NASA also favored museums that would use the shuttles to educate the public, and in particular children.
"We are excited that [Enterprise's] new home will be here at the Intrepid in New York City," Marenoff-Zausner said. "It will be a destination for the millions of tourists who visit our great city and region."
"The Enterprise not only supports our mission to honor our heroes, educate the public and inspire our youth, but will offer a thrilling platform for STEM [science, technology, engineering and math] education, innovation and forward thinking," she said.
Concept for the Intrepid's new exhibition for shuttle Enterprise, which museum officials say they will need $85 million to build.

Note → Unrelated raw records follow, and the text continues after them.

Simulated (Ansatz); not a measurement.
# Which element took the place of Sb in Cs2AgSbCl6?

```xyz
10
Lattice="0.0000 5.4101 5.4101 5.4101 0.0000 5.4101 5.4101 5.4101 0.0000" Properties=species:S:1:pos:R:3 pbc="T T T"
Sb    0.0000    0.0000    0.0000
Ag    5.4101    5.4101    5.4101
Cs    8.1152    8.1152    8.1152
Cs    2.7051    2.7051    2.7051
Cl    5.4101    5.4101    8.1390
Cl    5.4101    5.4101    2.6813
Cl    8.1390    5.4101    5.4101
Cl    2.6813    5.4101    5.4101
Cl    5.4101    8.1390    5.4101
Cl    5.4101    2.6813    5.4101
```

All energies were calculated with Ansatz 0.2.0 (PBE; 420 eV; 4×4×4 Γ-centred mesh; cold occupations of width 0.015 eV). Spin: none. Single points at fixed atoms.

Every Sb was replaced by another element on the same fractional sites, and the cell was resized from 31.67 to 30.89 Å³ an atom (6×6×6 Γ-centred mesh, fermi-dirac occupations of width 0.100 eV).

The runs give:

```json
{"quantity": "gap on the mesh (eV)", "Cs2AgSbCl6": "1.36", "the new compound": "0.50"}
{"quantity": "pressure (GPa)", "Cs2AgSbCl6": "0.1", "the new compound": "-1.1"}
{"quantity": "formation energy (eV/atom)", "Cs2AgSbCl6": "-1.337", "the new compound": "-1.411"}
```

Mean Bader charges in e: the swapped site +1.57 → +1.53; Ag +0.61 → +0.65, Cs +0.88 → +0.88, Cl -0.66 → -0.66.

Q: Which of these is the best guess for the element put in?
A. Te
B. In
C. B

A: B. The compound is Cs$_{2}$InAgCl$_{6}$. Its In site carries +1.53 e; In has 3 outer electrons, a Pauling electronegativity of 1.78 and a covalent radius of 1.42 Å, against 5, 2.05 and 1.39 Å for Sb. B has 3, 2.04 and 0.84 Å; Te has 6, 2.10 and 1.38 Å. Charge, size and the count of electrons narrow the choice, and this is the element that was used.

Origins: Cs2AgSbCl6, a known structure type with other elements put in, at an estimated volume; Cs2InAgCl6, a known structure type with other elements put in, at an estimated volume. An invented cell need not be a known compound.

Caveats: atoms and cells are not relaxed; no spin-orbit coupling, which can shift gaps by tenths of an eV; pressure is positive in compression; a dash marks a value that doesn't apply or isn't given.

The Intrepid needs to cover NASA's cost flying Enterprise from Virginia to New York, reported to be $8.3 million, in addition to whatever costs are associated with the barge around the city. The Intrepid is also looking to raise $85 million to build the new museum and educational center planned to permanently house Enterprise.
Those costs however will deliver a much larger return to the city, according to Intrepid officials.
"Enterprise's new home will create a significant amount of new temporary and permanent jobs, and generate millions in economic impact annually for the local economy," said Richard Santulli, co-chairman of the Intrepid. "Enterprise brings a magnificent and historical artifact to New York City for millions to enjoy."
"We thank all of those who have supported and continue to support the mission of having Enterprise in New York City and at the museum," Intrepid's other co-chair Charles de Gunzburg said. "This historic addition to the Intrepid museum complex will be a great contributor to the region and the city and be a catalyst for further redevelopment in the neighborhood."